Was the recent heritage round a nostalgic trip down memory lane or some acid laced flashback conjured from the outtakes of Zabriskie Point? For those without Foxtel, the news, which travelled like wildfire last Saturday night, heralding that 20-1 outsiders the Brisbane Lions had defeated premiers West Coast Eagles, what’s more, at the latter’s Subiaco fortress, was a tonic filled with something akin to peyote. Such a result didn’t seem possible, let alone real. Then the footage came through.
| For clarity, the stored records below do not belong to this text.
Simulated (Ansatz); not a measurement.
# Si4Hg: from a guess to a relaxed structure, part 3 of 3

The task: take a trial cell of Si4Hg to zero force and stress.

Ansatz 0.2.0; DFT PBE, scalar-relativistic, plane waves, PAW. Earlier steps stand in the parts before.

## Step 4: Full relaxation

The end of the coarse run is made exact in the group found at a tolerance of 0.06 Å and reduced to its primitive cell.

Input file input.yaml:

Of all the retro-fashion statements made in commemoration of the 1970s such as the red shorts worn by the likes of the Western Bulldogs and Essendon and the rather apt yellow variety for Richmond, nothing over the weekend came close to challenging the double take inducing absurdity of observing Fitzroy, according to the available highlights footage, run rings around the Western Australian State Team.
An evening sure to have swelled the heart of the most melancholy of former Roy boys, the Brisbane upset victory seemed to surprise even coach Leigh Matthews who didn’t give his players much of a chance before the game. By Matthews' own admission when his side took to the field embossed with the FFC logo, it only just occured to him that they had been decimated by recent and not so recent retirements.
Having made the trip to Perth without Mick Conlan, Garry Wilson, John Ironmonger or even Darren “Doc” Wheildon, Matthews was understandably playing down his team’s chances in the Courier Mail, a paper no one outside of Queensland reads (and even there they don’t care much for it). Lucky for him too.
“We can’t tag ‘em all” Matthews was heard to say. “The hope is that they kick inaccurately at goal in the first half and that we capitalise on all the soft square-ups they’ll owe us later in the match after the umpires try and ensure the Eagles get off to their usual AFL assisted flying start.”
The tactic, an unusual one even by the four-time premiership coach’s standards, proved invaluable. West Coast coach John Worsfield admitted to the media after the game that he had no way of combating Matthews’ strategy – a strategy he credited assistant coach Craig Lambert with formulating.
"Lambert was always a left of field kind of guy" Worsfold said. "When he played in long sleeves all the time we thought it was because he was a burns victim. Turned out he just had bad acne. Covered it up well all the same" he added.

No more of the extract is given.